I need to measure some inductances, and I like using the nanoVNA (I do not own an LCR meter). One obvious way to measure an inductance with the nanoVNA is to connect it to Port 1, and see, at each frequency, the series R and series L as measured in the Smith Chart. However, I have found that these measurements are sometimes not very exact or reliable, I have found that the phase measurement is far more reliable and exact. So I have come up with a way to measure an inductance using the phase measurement in Port 1, and would like to share it, for anyone that finds it useful.
You connect a known coax cable to Port 1 (known Zo, velocity factor, and length). I use a small coax which came with the nanoVNA, with Zo=50 ohm, vf=0.66, l=0.215 m, and connect the inductance at its end. The nanoVNA is previoulsy calibrated in an adequate frequency range.
When the impedance as seen by the nanoVNA becomes infinite, the phase of \$\Gamma\$ is zero (and the Smith Chart crosses the x axis on the right of the chart). We can measure the frequency where this happens. The phase plot is like this:
At this frequency, all parameters are related in this equation: \$Z_o=wL\cdot tan\frac{w\cdot l}{v_p}\$, where you can calculate the inductance L. \$v_p\$ is the phase velocity, \$v_p={vf}\cdot c\$,and c is the speed of light in vacuum.
I have produced a list with various zero-phase frequencies and their corresponding inductances.
calcL.pdf (411.57 kB - downloaded 181 times.)

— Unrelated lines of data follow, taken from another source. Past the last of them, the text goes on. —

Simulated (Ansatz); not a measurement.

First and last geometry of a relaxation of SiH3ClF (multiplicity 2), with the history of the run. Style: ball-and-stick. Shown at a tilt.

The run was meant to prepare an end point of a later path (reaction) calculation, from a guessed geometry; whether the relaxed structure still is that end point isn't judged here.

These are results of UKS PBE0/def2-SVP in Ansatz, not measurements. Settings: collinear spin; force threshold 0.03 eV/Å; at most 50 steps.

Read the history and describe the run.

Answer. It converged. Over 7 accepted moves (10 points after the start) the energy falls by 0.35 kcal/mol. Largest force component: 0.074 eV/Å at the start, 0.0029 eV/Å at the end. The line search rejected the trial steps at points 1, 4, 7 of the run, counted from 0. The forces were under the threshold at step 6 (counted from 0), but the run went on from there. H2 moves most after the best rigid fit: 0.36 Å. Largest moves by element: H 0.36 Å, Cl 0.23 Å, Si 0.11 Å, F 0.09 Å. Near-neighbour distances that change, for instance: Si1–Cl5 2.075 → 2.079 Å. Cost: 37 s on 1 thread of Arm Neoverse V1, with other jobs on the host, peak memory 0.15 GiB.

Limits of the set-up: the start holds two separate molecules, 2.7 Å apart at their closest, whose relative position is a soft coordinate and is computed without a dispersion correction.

For example, I connect an inductance to my coax, and I measure with the nanoVNA a zero-phase frequency of 11 MHz. The inductance is then 9.6 uH.
You can change the frequency range and the coax length to measure different inductance ranges. This method allows the measurement of very small inductances: if you measure a zero-phase frequency of 175 MHz, the inductance is 18 nH. It provides good resolution at these small inductance values. I hope this is useful to somebody, at least it is to me.